Charles Pigott, who guided Bellevue-based truck maker Paccar Inc. for more than 30 years, announced at the company's annual meeting yesterday that he will retire.
Pigott began his career at Paccar in 1956. He has been president since 1965 and chief executive officer since 1967. He will step down from those posts at the end of this year but will remain on the company's board.
"The time has come for new ideas and fresh energy," said Pigott, 67. He said he did not know who his successor would be.
Analyst Paul Latta of Ragen MacKenzie in Seattle said he was not concerned by the announcement. Latta cited Paccar's overall strength and the presence of a few longtime Paccar executives who could step forward to fill Pigott's slot.
"In general here, I don't think there's going to be a change in strategy," Latta said.
During his four decades at Paccar, Pigott saw the company's sales swell from $2.8 million to a record $4.6 billion in 1995. Shareholders last year received a record dividend of $4 a share.
As the third-largest heavy-duty-truck maker in the nation, Paccar saw its market share in the U.S. rise to 21 percent last year. It will increase again this year, despite a large drop in demand for heavy-duty trucks that began in the second half of 1995, predicted Mark Pigott, Paccar's vice chairman and Charles Pigott's son. "This year our plan is to double our sales in Class-7 (smaller delivery-sized) trucks," Mark Pigott said.

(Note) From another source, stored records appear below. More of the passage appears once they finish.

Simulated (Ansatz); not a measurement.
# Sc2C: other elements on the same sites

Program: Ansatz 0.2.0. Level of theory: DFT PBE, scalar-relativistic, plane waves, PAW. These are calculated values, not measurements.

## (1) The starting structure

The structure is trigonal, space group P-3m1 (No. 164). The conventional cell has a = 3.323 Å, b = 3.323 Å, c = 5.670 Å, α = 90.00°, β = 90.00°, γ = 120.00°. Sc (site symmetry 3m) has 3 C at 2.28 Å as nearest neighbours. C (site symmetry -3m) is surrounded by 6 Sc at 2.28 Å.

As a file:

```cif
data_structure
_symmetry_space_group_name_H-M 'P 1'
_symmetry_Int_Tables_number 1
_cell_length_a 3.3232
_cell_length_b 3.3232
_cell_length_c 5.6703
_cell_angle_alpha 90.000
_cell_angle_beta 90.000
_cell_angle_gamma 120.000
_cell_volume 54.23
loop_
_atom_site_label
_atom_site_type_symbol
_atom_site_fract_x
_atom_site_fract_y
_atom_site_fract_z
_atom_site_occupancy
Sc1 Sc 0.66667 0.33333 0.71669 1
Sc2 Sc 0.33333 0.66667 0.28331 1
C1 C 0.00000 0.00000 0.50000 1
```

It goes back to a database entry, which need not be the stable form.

Industry analysts have predicted that total U.S. truck sales will be between 150,000 and 160,000 in 1996, down from 205,000 last year.
To combat the downturn, Paccar laid off 900 employees at its Renton and Tukwila plants this year and closed a plant in Ste. Therese, Quebec, where about 950 employees had been on strike since August.
The company also announced yesterday that it will open six more of its Grand Auto and Al's Auto Supply stores in Washington this year.